Big Weekend: Liverpool, Martial, Allardyce, Leicester

Daniel Storey

Game to watch – Liverpool vs Tottenham
As Matt Stead wrote this week, Jurgen Klopp is the victim of his early season success. From an outsider’s perspective, a manager who took over a team who had won four of their 11 games all season, took them to eighth, effected a large turnover of players, has a young squad and now has that team one point from the top four and four points from second would not be under any pressure. Welcome to the Premier League, where the talk of crisis is deafening.

One area in which Liverpool have been impressive all season is against the best teams in the league. Seven matches against the current top six have produced three wins and four draws; they are the only member of the group to be unbeaten in that mini-league. That only makes Saturday’s visit of Tottenham more intriguing, for Mauricio Pochettino’s side have lost fewer games than any other Premier League side. Their victories over Chelsea and Manchester City were two of the most impressive performances of the season so far. On their day, Tottenham really can overpower anyone.

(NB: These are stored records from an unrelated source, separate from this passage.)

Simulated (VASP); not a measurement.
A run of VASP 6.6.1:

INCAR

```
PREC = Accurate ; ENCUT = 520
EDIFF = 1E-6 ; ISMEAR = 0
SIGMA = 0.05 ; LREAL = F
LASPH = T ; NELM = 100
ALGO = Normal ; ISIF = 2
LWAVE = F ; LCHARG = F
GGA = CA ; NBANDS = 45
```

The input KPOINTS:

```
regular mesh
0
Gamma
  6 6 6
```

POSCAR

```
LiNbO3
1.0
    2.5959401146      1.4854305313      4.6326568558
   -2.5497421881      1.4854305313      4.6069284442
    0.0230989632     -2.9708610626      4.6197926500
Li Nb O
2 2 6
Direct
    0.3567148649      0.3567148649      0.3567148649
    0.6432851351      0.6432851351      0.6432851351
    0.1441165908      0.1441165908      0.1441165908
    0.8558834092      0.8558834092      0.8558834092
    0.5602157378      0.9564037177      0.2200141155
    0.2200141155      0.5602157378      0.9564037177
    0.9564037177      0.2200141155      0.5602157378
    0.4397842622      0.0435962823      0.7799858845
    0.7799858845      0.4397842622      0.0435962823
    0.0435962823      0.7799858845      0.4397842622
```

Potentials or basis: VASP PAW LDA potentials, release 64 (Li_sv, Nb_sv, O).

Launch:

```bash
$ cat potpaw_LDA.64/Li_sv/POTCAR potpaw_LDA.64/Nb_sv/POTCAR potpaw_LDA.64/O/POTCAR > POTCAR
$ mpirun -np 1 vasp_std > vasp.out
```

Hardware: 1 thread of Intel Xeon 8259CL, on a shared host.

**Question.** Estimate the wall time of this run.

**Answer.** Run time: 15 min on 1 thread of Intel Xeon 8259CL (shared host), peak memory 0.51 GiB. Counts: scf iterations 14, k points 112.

With Arsenal, Manchester United and Manchester City facing Hull, Watford and Bournemouth respectively this weekend, this becomes a ‘must not lose’ fixture for both teams at Anfield. Yet with Liverpool struggling against the league’s lesser lights who sit back and then pick off a creaking defence, Klopp will be desperate for a feel-good victory that would render any talk of crisis redundant. Lose, and those shouting their criticism will only go and fetch a taller soapbox.

Pochettino too will know the importance of an away win to rid supporters of their own doubts. There isn’t much to be pessimistic about in a Spurs world, but here is a statistic to pour some cold water on proceedings: Since May 2015, Tottenham have only won one away game against a current top-eight side. Addressing that record at Anfield would give them a huge lift in a top-four race that shows no sign of letting up in intensity.

 

Player to watch – Anthony Martial
– One league start this year, when he was taken off after 65 minutes with Manchester United trailing 1-0.
– One league goal since October.
– One full 90 minutes in the league all season.
– No shots on target in the league in 2017.
– Actually, no shots of any kind in the league in 2017.
– One chance created in 2017.

Those statistics don’t reflect a forward who is playing badly, they reflect a forward who isn’t playing at all. That has to change if Martial isn’t going to be pushed so far from Manchester United’s centre stage that he’s stood in the car park crying.

 

Team to watch – Leicester City
I still can’t quite understand the logic of Leicester’s ‘this club is together and united’ public call-to-arms. Offering a public vote of confidence in your manager only underlines the severity of the situation that provoked such a statement while simultaneously bringing more attention to it. If people were discussing Ranieri potentially being sacked on Sunday, it became back-page news on Tuesday.

The vote of confidence also provoked much debate about who is to blame for Leicester’s problems this season, with most laying the blame at the feet of the players. That’s all very well and wonderfully respectful to Ranieri, but that’s not how these situations work. There are no more transfer windows between now and May, so if Leicester lose their next three matches then the club’s owners cannot change the players. They can and will change the manager.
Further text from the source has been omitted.